ULA Atlas V launches from Cape Canaveral with missile warning satellite

ORLANDO, Fla. — The United Launch Alliance Atlas V rocket successfully launched from the Cape Canaveral Space Force Station Friday evening while carrying a missile warning satellite among its payloads for the U.S. Space Force.

The rocket lifted off from Space Launch Complex 40 shortly after 7 p.m., after being delayed on Thursday due to bad weather.

On board was two satellite payloads including the Wide Field of View (WFOV) Testbed developed by L3 Harris based on a Millennium Space Systems platform to be used for tracking missile threats. Also on board is the Space Test Program’s USSF-12 Ring spacecraft, built by Northrop Grumman, which itself will be hosting classified payloads. Both the WFOV and Ring spacecraft are headed for geosynchronous orbit approximately 22,000 miles above the equator.

“We’re focused on integration of an end-to-end mission capability for resilient space-based missile warning tracking and defense to prevail what is a fast-evolving threat, particularly in hypersonic missile threats across the globe,” said Col. Brian Denaro, Program Executive Officer for SSC’s Space Sensing Directorate. “The change in the threats we see coming online today are highly maneuverable, and so it’s harder to predict where those missiles are going to go, therefore the need to be able to track those missiles through their course of flight.”

The WFOV experiment, will cast its more sensitive eye over more than one-third of the Earth across the Pacific during a planned three-year test run. It’s a prototype that’s a first step in what Denaro said is the Space Force’s No. 1 mission, planned to be part of a future satellite architecture that would provide 24/7 coverage of global missile threats.

USSF-12 marks ULA’s 94th National Security Space mission, and it has two more on tap later this year.
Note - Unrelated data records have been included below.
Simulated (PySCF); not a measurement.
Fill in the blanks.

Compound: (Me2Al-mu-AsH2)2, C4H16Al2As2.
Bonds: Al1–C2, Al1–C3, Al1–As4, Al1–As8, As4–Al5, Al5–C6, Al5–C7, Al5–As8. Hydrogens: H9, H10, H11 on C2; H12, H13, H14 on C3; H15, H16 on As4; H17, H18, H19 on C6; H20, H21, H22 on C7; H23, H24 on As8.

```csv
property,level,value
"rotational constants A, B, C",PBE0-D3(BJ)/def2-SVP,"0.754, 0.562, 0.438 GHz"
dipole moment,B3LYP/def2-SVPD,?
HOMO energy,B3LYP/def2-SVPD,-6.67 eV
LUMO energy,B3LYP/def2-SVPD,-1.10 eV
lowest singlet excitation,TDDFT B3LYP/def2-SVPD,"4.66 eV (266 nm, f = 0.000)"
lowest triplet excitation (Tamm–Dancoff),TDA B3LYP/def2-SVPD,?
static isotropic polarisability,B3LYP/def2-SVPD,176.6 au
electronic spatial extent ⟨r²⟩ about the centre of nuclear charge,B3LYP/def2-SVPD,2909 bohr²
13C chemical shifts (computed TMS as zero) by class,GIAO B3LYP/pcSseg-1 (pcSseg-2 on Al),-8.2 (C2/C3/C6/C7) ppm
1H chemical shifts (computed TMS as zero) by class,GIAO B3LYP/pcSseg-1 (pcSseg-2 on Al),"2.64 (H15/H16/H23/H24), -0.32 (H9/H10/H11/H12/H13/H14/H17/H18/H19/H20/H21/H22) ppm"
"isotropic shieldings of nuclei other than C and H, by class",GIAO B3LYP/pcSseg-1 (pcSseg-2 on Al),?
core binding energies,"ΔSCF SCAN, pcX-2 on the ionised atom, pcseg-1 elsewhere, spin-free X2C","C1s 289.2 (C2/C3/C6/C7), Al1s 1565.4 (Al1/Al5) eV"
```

“The Atlas V has been a very good, reliable launch vehicle for us,” said Space Force Col. Erin Gulden. “It’s placed valuable national assets into the intended orbits, which has added to our national security space launch program of unprecedented success for over the past 90 consecutive launches since 2003.”

The flight is the fourth for ULA this year, still using the workhorse Atlas V rockets that will soon be replaced with the new Vulcan Centaur.

The planned launch comes days after SpaceX managed another Falcon 9 launch just south of ULA’s launch pad, the 27th for Elon Musk’s company this year.

The previous ULA missions included last month’s launch of the Boeing CST-100 Starliner to the International Space Station. The company has set aside enough Atlas V rockets to complete its contract with NASA for ferry service via the Starliner to the station through at least 2025.

Its future Vulcan rocket is capable of the service, as well, but Boeing has yet to request certifying that rocket for future Starliner flights. All the remaining Atlas V rockets are spoken for as well, with many tied to launches for Amazon’s Project Kuiper, an internet satellite constellation set to compete with SpaceX’s Starlink. That project has also bought up 38 Vulcan flights as well.

The Vulcan’s first launch is on track to come before the end of the year, said ULA’s VP of Government and Commercial Programs Gary Wentz. It has two certification flights on tap before its first launch for the Department of Defense in late 2023, the first of three on its manifest for the Space Force that year.

“We have seen no loss or missed opportunities for delivery of capability,: Gulden said. “We’ve got ULA providing a great Atlas fleet and Delta fleet for what we need today, and Vulcan is on track for delivery for that first acquired mission at the end of next year, so I would say from the Space Force perspective, we don’t see any issues or concerns at this point in a gap in capability or ability to launch.”

The new ULA rocket has faced delays including the delivery of its engine, the BE-4, from Jeff Bezos’ Blue Origin. ULA expects delivery of its first usable engines this summer. It’s part of the new U.S. requirements to steer off of Russian-made rocket engines by 2022. Blue Origin’s in-the-works New Glenn rocket will also be using the BE-4, but its first launch is not expected until 2023 after it’s satisfied its supply contract for ULA.

To date ULA has flown 151 missions since the joint venture between Lockheed Martin and Boeing was formed in 2006. It’s been the DOD’s go-to launch provider until recently branching out to SpaceX. The future could see more launch service providers as well as they come online such as Astra Space, Relativity and Blue Origin.

“We’re looking to the future. We are working together with our current industry partners that provide our current launch services,” Gulden said. “Future launch services as industry continues to build capabilities and technology — just as we have done with other new entrants, we will continue to work with those entrants and if they’re able, capable and willing to contract within U.S. government and United State Space Force, we’ll be willing to include them in our future launch opportunities to provide those critical national capabilities that are required.”